Iran Denies Reports of Decline in Its Oil Exports
Thursday, 17 May 2012 | 00:00
Iran's Oil Minister Rostam Qasemi denied reports that there has been decline in Iran's oil experts, the semi-official Mehr news agency reported.
Asked by reporters, in Iran's northeastern Khorasan Razavi province, whether he confirms a decrease in Iran's oil exports, the minister said: "We are not facing any decrease in (oil) exports," according to Mehr.
He also rejected the reports that 30 million barrels of Iran's oil are left on the southern waters of the country.
Recently, foreign media reported that due to the sanctions and as a result of reduction of oil purchase by Iran's customers, Iran has reserved its extracted oil up to 30 million barrels on its southern waters.
India Tuesday said it had decided to reduce crude oil imports from Iran by 11.1 percent this fiscal year to 15.5 million tons, a move which comes in the wake of pressure from the United States to isolate the Gulf nation over its nuclear program.
"Total crude oil imported from Iran by Indian companies during the period 2010-11 and 2011-12 is 18.50 million tons and 17.44 million tons respectively. The target fixed for import of crude oil from Iran for the year 2012-13 is approximately 15.5 million tons," Indian Minister of State for Petroleum and Natural Gas R.P. N. Singh told the Parliament.

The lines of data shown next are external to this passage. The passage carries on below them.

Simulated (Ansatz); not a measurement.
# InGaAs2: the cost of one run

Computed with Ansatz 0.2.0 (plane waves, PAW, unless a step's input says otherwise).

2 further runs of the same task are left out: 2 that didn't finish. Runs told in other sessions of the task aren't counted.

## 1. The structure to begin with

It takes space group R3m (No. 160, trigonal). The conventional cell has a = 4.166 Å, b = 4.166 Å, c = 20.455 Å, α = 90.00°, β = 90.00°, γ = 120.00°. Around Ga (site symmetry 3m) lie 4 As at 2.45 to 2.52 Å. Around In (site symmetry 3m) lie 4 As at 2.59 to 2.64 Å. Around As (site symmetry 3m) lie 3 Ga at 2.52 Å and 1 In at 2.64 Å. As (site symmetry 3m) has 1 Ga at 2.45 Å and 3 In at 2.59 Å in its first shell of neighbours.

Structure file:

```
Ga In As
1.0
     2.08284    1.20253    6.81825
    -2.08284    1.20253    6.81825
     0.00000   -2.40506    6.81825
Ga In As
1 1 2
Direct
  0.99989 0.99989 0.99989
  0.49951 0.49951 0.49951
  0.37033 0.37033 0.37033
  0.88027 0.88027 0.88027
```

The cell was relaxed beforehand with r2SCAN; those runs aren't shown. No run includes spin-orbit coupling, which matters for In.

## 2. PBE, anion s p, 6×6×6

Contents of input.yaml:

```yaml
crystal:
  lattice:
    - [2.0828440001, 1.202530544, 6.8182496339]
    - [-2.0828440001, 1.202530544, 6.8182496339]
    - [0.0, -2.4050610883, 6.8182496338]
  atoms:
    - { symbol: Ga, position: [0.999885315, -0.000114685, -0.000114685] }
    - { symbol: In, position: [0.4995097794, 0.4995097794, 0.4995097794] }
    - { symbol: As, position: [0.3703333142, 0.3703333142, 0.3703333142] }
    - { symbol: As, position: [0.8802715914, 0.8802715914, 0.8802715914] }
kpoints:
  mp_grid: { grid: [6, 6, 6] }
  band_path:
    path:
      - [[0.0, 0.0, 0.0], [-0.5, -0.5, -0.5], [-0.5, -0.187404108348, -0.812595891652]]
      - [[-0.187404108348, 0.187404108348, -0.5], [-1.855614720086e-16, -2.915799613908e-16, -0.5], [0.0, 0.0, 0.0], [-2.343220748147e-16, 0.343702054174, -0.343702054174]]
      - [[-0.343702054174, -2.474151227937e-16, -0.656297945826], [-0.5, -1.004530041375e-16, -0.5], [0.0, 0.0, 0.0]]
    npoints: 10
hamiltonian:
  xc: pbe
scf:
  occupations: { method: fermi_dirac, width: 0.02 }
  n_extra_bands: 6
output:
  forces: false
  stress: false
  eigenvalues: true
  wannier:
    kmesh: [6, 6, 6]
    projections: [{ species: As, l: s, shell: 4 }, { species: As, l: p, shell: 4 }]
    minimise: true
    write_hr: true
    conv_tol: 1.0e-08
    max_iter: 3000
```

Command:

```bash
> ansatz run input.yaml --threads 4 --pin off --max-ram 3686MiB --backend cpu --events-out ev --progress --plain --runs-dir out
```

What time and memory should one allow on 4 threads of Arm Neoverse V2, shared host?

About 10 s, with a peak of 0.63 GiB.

India currently imports 80 percent of its crude oil from over 30 countries, and it relies on Iran for 12 percent of these imports.
Indicating that the reduction in oil imports from Iran is not based on the U.S. pressure, the minister said that the quantum of crude oil imported by Indian refineries from various sources is decided by themselves on the basis of technical, commercial and other considerations.
"To reduce its dependence on any particular region of the world, India has been consciously trying to diversify its sources of crude oil imports to strengthen the country's energy security," Singh said in a written reply to the Parliament.
India's decision came a week after U.S. Secretary of State Hillary Clinton said that New Delhi needed to further reduce imports from Iran to win waiver from U.S. sanctions.
To reduce the impact of sanctions on the country's oil sector, Iran's oil minister asked the EU, in April, to reconsider its sanctions on the Islamic republic's oil exports.
EU leaders approved in January the latest raft of restrictive measures on Iran's oil exports over Tehran's nuclear program they suspected of military aims. The sanctions were expected to come into force on July 1 but the EU states postponed the consideration of the plan.
"If Europeans don't cancel the oil sanctions, they will, for sure, have grave impacts on the energy market especially on the energy security," Qasemi said on the sidelines of an international oil show in Tehran on April 19.
"We are waiting for good news (from the Europeans) and the Europeans' response to Iran in Baghdad will be important for the oil market," said the Iranian oil minister.
The Iraqi capital of Baghdad will be hosting the next round of nuclear talks on May 23 between Iran and the world powers. The dialogue is expected to bear fruit in resolving the dispute over Iran's nuclear program.
On Tuesday, the local satellite Press TV reported Iran and Iraq are talking to establish a joint oil company.
Iran and Iraq are set to hold a new round of talks focusing on the development of a joint oil field as well as the establishment of a joint oil company, said the report.
Energy officials from the two countries will discuss the issues in Tehran on Tuesday.
Tehran and Baghdad are scheduled to form a six-member joint technical committee to conduct related studies and monitor the implementation of joint plans, according to the report.
Currently oil officials of the two neighboring countries have agreed to develop the Sohrab oil field in Iran's southwestern province of Khuzestan, and Iranian contractors will develop the joint field under a proposal by Iraq, said Press TV.
The two countries have 23 joint oil fields in the border regions.